Secondly, the PCCs will not be subject to any impartial inspection or scrutiny process, unlike police authorities. Although they will operate under the watchful eye of the police and crime panels, which may provide some sort of check on their activities, I fear it will be a much more feeble one than some of us would like to see. The performance of the commissioners, we are told, can only be fully and appropriately judged after four years, at the ballot box. So if they are slow learners, poor performers, mavericks or dangerous ideologues—and we have seen such people elected in recent mayoral contests up and down the country—the public are stuck with them. Imagine the possible damage to a force’s performance or the changes that could take place in four short years. We could see massive outsourcing to private companies to save money, without essential safeguards in place to protect the public interest. It is not difficult to predict enormous variations in policing quality and levels of service across the country, with the result, again, of undermining public confidence and public safety.
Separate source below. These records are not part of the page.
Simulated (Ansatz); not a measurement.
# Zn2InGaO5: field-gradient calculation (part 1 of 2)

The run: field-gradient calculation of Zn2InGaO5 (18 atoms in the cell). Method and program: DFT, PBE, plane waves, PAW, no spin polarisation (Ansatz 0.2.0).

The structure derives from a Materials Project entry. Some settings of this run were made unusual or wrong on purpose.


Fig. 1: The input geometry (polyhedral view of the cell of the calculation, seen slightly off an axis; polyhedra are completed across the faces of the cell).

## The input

The third issue I wish to highlight is the impact of the election of commissioners on local partnerships. I have spent a lot of time in the past few months at policing meetings up and down the country, hearing about the work of local partnerships involving the police, and how successful they have been. What has been most striking is the level of police integration into a range of local networks that are delivering impressive results, which is what lies behind this sustained fall in crime. But there is considerable anxiety about how the election of commissioners will impact on existing partnerships.
We know that some of the funding that went to community safety partnerships is already being redirected to commissioners, who will be able to spend this money as they choose. They will be able to commission a range of local services, and naturally they will want to make their own mark and establish their credentials, with an eye on the next set of elections. We will see them announcing their presence locally with a raft of eye-catching new initiatives, challenges to divisional commanders or local authorities—a series of high-profile activities. Can it really be assumed that there will be a smooth transition and that the commissioners will galvanise local groups into new and more productive relationships, or will they not rather undermine the effectiveness of what already exists and is delivering results? We can only guess at this stage, but establishing local priorities and giving funding to one group and not another is a complex and sensitive task, best done by a body representing a range of interests. One party-political commissioner handing out largesse at local level to some groups and not to others will be a sure recipe for public unrest and loss of confidence, with the danger that marginalised groups, vulnerable young people or unfashionable causes will be ignored.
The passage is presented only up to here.